Researchers have studied athletes in other sports, like basketball, soccer, motorsports, and cricket, and found that experts in these sports have better visual acuity and contrast sensitivity than non-experts.
Studies have also shown that vision is a complex sense and many factors are at play for high-level athletes who rely on vision to succeed.
But before moving forward, we’re gonna need some definitions – that way, we’re all on the same page.
Elements of vision that matter in sports are:
Visual attention and peripheral vision: The eyes’ field of focus – called the visual field – is actually rather small. We can only fixate our attention on fine details with both eyes in a narrow visual field.
But you can still “see” things in your peripheral vision – they’re just out of focus. Peripheral vision is most important in sports with quick movements, such as basketball.
Eye dominance: Just as you’re right-handed or left-handed, you’re also right-eyed or left-eyed. Your dominant eye processes information and sends it to your brain more quickly than your non-dominant eye.
For baseball hitters, knowing which eye is dominant might influence how you position your head during your stance to get the best view of the incoming pitch.
Eye movements: This refers to the speed with which your eyes can track what’s in your field of vision
These eye movements – occurring either as you’re moving, as the game’s object is moving, or both – are also integral to visual success in sports.
Visual acuity: Visual acuity refers to accuracy – or how much detail you can discern from certain distances.
Greater accuracy leads to more success for elite athletes.
Contrast sensitivity: Contrast sensitivity is an accuracy measurement that gauges the ability to process visual information under varying lighting conditions.
As an object’s velocity increases, your contrast sensitivity is likely to decrease.

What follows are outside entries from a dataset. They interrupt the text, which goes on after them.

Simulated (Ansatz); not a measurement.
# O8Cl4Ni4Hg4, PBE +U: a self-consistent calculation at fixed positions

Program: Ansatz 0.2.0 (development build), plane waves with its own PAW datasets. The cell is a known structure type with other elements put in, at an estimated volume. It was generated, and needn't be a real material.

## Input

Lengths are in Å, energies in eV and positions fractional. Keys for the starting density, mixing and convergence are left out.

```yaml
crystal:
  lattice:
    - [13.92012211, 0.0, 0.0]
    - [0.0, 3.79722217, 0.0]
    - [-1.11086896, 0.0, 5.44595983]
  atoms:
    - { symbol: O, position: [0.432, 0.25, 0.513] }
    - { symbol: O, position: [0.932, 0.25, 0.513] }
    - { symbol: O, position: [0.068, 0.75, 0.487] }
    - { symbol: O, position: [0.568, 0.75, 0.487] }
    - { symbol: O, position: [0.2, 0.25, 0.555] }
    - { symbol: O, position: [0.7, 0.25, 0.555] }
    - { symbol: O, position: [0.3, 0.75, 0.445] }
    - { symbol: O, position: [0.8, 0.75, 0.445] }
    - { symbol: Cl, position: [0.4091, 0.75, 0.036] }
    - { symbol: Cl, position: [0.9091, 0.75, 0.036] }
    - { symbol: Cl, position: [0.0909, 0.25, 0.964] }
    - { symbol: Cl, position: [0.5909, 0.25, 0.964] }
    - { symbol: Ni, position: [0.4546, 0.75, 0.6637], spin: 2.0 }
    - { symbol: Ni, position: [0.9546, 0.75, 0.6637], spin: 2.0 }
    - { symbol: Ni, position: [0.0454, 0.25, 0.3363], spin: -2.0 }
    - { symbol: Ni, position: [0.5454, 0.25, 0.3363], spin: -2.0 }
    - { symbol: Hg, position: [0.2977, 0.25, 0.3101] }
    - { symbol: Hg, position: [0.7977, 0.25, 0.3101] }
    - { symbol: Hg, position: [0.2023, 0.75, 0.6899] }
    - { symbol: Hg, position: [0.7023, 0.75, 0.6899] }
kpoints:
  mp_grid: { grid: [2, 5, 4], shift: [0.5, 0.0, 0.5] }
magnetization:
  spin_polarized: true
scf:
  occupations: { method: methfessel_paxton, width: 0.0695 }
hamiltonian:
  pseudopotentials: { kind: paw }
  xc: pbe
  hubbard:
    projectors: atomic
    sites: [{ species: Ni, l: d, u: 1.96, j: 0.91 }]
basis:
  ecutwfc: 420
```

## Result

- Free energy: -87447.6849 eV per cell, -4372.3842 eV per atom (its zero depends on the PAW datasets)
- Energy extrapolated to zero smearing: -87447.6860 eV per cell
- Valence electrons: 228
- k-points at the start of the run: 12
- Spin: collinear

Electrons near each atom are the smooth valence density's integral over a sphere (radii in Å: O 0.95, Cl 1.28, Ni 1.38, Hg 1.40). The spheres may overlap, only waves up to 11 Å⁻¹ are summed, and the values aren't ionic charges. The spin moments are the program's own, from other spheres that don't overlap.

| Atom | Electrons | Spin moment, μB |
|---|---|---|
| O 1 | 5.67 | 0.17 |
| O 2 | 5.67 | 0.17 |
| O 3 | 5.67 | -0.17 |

Batters with better contrast sensitivity functioning have an easier time picking up the ball visually as the pitch comes hurling in.
Now, remember, it’s visual skill working together with sensorimotor skills that give elite athletes their edge.
So, with the necessary visual definitions out of the way, let’s do the same for sensorimotor terms.
Your sensorimotor skills allow you to receive messages – known as inputs – through your senses and produce a motor response – AKA, output.
First, you have your three main sensory skills types:
The five senses: hearing, touch, smell, taste, and sight
Vestibular: inner ear – your head position helps control balance
Proprioception: your body’s ability to perceive its own position within space
Then, you have your motor skills, which are related to our muscles and movements.
These two sets of skills – sensory and motor – work together, of course, to form your sensorimotor abilities.
#What are some examples of sensorimotor skills being used in baseball?
Body in space: At a young age, you learn how to recognize where you are in relation to other people and objects.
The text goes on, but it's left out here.